Field Hockey Canada > Top-notch Canadian officials at Jr. Pan Ams

Top-notch Canadian officials at Jr. Pan Ams

September 28, 2012 | Field Hockey Canada |

Canada sent six top-notch officials to the recent 2012 Pan American Junior Championships in Guadalajara, Mexico.  Technical Officer Tony Stewart, Assistant Umpire Manager Sumesh Putra and Umpire Gavin Caldecott were on the men’s side.  For the women’s tournament, Tournament Director Madge Johnson, Assistant Umpire Manager Chris Wilson and Umpire Megan Robertson represented Canada.  Umpires Caldecott and Robertson each received their FIH badge in Guadalajara – a very exciting accomplishment. 

Tournament Director Madge Johnson, Assistant Umpire Manager Chris Wilson and Umpire Gavin Caldecott share their experiences.

FHC:  What was your experience at the Pan American Junior Championships?

Madge Johnson: It was a great experience!  There were 24 teams competing and hockey for 14 days in a row.

Chris Wilson:  My experience was pretty much what I expected: long days and many of them, but it was rewarding.  We had six umpires on the women’s side going for their FIH badge, and it was up to the Umpires Manager, Cinthia, and I to decide if they met the standard.  That was a big responsibility.  Giving advice to newly badged and more experienced umpires was a big responsibility as well. 

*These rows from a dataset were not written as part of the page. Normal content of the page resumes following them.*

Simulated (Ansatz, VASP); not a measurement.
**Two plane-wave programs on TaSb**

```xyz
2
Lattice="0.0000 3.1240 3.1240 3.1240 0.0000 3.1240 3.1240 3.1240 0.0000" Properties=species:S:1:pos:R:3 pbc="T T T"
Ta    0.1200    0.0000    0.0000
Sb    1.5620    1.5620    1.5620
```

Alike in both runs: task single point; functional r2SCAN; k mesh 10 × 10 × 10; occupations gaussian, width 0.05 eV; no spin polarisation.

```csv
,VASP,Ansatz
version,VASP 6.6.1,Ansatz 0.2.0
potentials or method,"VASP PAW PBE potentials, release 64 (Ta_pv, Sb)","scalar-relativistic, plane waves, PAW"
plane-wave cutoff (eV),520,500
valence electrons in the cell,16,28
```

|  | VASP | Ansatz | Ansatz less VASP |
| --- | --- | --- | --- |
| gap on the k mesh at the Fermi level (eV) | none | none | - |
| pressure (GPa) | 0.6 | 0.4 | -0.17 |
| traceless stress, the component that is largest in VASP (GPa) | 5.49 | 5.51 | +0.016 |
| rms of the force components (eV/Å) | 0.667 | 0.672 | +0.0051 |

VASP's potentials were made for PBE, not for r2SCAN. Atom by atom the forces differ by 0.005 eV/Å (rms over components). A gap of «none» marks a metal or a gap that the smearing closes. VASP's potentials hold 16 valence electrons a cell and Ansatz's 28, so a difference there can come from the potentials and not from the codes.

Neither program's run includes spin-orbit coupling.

Gavin Caldecott:  I had a fantastic experience.  The level of hockey and styles on display were very different between all the teams, and umpiring the different levels of skill means that you have be able to change your umpiring approach for every game.  It was also good to meet and work with a very diverse group of umpires.  The North American, Caribbean, South American and Central American umpires all have slightly different styles and approaches to the game, and we have to mix it all up and still be consistent!  Off the pitch, both the women’s and men’s groups got on together very well, and we had a good time. I’ve certainly made some good friends, and I hope my umpiring career allows me to keep in contact with those individuals for the next few years.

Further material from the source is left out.